Closed gjmulder closed 4 years ago
Since you're using the default centroid (PAM), the calculated cross-distance matrix has num_ts ^ 2
elements, which already is larger than .Machine$integer.max
for num_ts = 46341
. This means that the matrix has to be indexed internally with something like long int
, and apparently the proxy
package cannot handle something related to that ("L2"
distance is provided by proxy
).
I believe the distances included with dtwclust
wouldn't have this specific limitation, in fact I tested this and it worked:
library(dtwclust)
series <- lapply(1:46342, function(ignored) { rnorm(5L) })
dm <- proxy::dist(series, series, method = "lbk", window.size = 1L)
This means that the problem you're having is due to the proxy
package. Nevertheless, I wonder if it's worth adding an implementation of Manhattan/Euclidean distance within dtwclust
to both leverage multi-threading and avoid this problem.
Changing from PAM to median seemed to fix things, thanks. I produced a somewhat inefficient method for estimating sqrt(.Machine$integer.max)
. Thanks for the quick response and solution!
I have started my investigation using the defaults, as you will observe that I have rather a lot of TS. I am using your supplied reinterpolate function to ensure my TS all have the same length.
I suspect any form of DTW is going to take considerable time to run, even with 32 cores and 64GB of memory I have available. Do you have any suggestions on what methods to use / avoid in terms of computational complexity and memory util?
If z-normalization isn't an issue, k-Shape might be a good starting point. If you definitely need time warping, do take a look at dtw_lb
with DBA or even mean for centroid calculation.
If your use case can use foreach
parallelization, you'd probably benefit from few R processes with many threads per process, say 4 processes with 8 threads each.

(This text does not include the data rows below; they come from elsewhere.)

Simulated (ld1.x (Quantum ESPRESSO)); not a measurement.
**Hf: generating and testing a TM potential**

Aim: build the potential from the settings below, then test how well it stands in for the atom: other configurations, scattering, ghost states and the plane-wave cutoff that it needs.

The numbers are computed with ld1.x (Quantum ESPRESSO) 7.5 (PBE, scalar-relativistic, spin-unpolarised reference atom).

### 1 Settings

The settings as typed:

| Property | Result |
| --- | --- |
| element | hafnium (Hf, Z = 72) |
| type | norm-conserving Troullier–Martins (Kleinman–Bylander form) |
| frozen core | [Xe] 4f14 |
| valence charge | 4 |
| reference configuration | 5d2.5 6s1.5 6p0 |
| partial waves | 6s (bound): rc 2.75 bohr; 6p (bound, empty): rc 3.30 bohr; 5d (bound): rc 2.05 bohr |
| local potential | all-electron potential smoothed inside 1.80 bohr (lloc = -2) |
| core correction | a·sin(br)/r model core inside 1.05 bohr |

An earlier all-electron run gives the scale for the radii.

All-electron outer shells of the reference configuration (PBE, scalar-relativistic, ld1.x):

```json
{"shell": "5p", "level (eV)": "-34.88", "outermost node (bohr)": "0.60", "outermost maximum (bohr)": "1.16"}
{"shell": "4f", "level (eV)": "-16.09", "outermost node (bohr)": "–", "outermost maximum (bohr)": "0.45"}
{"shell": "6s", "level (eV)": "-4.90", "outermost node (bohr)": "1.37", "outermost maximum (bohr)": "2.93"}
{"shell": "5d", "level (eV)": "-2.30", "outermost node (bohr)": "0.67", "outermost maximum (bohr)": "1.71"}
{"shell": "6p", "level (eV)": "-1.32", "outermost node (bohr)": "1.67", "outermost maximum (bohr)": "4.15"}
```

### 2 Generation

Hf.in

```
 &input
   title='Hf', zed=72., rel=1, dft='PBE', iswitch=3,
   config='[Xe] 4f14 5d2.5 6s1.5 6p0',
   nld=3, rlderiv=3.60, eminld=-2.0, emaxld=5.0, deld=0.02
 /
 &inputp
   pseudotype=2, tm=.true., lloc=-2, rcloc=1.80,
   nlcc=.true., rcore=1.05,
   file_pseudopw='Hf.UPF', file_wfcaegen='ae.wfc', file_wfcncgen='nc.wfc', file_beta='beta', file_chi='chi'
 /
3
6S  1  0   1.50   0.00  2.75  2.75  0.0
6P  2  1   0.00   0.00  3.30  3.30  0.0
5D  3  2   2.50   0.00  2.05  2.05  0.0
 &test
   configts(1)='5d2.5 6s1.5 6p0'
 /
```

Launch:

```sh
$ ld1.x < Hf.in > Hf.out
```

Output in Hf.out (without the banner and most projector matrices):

Make sure to give the vignette at least one full read. It's pretty long, but it should help you identify at least which things you definitely shouldn't use.
Thanks for your help. Great package for experimentation and exploration.
Reproduced with R version 3.4.4 and R version 3.6.1, using dtwclust both from CRAN and version 5.5.5 from Github.
The following code will reproduce the issue. Note that it takes considerable memory (> 16GB) and time to run the 46341 working test case, while 46342 throws the error immediately.